This design was hatched from an incident where a Fish and Game employee tased a pissed off moose in the leg and knocked her down. The moose was all crazy and shit because her kids had been trapped by the officer and were crying for her. The stupid animal was making it hard for the nice officer to get to her frightened and crying children because animals do dumb shit, like stick up for their kids. Contrast this with the human mother who wisely used her baby as a human taser shield.
They have been rated safe to be used on bears and moose, which makes me wonder how many insanely pissed off giant forest animals it took to prove this thing had the punch necessary to immobilize 700 pounds of angry woods-monster.
5) The Taser Shockwave
What if your issue is not a giant angry deer-beast? Instead, it’s a bunch of drunken assholes who think Molotov cocktails and stolen TVs are the proper way to show your team spirit. Sure, the ECD will allow the errant forest ranger to dispense capital punishment on the street, but when the first guy is done cooking, his friends will still be standing, ready to pummel him with his remains. Wouldn’t it be nice if you could reduce a crowd to a bunch of screaming infants?
Very good, that will do nicely. The Taser Shockwave mounts several tasers and fires them all at once, ensuring that an angry mob can quickly be reduced to a loud puddle of urine in a matter of seconds. It’s like Metalstorm and Thor had a baby and it looked like a claymore mine. In case a dozen highly electrified darts simultaneously fired into a crowd just isn’t “it goes to eleven” for you, try 51 of them:
That is a bargain there. Sure, it costs five times as much, but you make up for it with the fact that everyone who sees it pees their pants long before you ever have to fire it off. But why wouldn’t you want to let it go?
Seriously, if I had one of those, I would lure cats into my yard just to let it rip.
4) Wearable Tasers
You are probably wondering why in hell anyone would want to wear a taser. Well, there are a couple of answers to that, the first being, the people wearing the stun belt don’t want to be wearing it, they have to. The idea is to put tasing power in your hands when transporting prisoners that are otherwise considered too dangerous. There are freaks of nature who can break a pair of cuffs, but even they would be stopped dead in their tracks by 50,000 volts delivered straight to their kidneys. And some models have wrist restraints, too, so they can punch themselves in the face when they lose all bladder control.
All the cops need to do is push a button. No human being should have access to that kind of awesome power.
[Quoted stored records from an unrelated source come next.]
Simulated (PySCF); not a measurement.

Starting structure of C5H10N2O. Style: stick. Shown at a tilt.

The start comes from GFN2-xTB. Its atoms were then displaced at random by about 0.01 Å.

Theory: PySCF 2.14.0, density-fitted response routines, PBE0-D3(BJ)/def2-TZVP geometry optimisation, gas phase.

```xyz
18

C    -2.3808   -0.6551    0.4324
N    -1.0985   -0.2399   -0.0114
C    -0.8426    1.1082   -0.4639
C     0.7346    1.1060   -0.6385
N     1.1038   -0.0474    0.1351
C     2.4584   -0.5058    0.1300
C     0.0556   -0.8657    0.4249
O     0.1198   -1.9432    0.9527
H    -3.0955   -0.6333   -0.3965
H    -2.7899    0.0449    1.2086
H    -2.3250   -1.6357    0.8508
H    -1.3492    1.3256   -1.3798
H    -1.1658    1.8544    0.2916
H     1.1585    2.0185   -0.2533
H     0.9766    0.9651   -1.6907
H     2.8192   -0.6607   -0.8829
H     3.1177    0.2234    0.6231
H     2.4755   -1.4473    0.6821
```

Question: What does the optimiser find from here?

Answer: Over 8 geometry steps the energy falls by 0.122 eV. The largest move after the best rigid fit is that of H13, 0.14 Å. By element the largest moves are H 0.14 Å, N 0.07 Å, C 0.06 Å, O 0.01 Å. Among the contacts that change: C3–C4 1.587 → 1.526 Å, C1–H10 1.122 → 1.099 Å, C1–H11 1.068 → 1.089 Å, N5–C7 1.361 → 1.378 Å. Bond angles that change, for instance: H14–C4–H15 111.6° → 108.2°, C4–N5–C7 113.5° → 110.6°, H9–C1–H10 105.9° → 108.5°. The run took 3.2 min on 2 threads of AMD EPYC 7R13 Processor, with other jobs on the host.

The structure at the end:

Another idea that has been patented, but not put into service yet, is basically putting the defibrillator on the outside of the garment, and allowing someone to remotely trigger it. This has the incredible ability to make you more dangerous to those around you than yourself. It has been suggested that this technology could be used to defend someone, say, cops on a sting.
Or, as one site suggested, use it on K-9 units. That way, when the police doggy is chewing someone’s arm off and they resist, the human officer can hit a button, and the perp will go from a screaming mess to an electrified screaming mess. Seriously, don’t fuck with police dogs; the world was a scary enough place without thunder-powered carnivores.
3) Taser Robots
If the title made you fear for our future a little, then congratulations, you have a soul. Fortunately for our boys in blue, the good people who bring us less-than-lethal protection sold theirs to some sparking demon years ago and came up with all this crazy shit so I could write about it. So, if making the Shockwave wasn’t enough, they have decided to make an autonomous variety in case you need to fry someone but can’t be there in person.
Sure, it looks a little goofy, but then again so do orangutans, and they can rip your arm off. But if an autonomous sentry is a little too static for you, how about a taser-armed robot with tank treads?
Not to get too overloaded with 80’s movie references, but that is the synergy of Short Circuit, Batteries Not Included and Deadly Friend, only with less “Cristy Swanson” and more “Cooking your testicles like a pair of Scotch Eggs.” Oh, and speaking of tiny flying saucers, the French are apparently trying to shed their “wuss” image and bolster their “asshole” one by conceiving and making miniature flying saucer taser drones.

2) Wireless Tasing
As I have mentioned before, wires suck, and they especially suck if you are trying to electrocute something, and don’t want to be anywhere near it. But we live in the modern world, where wires are quickly becoming an option. Enter the aerosol taser, which sprays a conductive cloud and then allows you to zap the living shit out of everything inside it. Imagine a can of bug zapper that you can use on people.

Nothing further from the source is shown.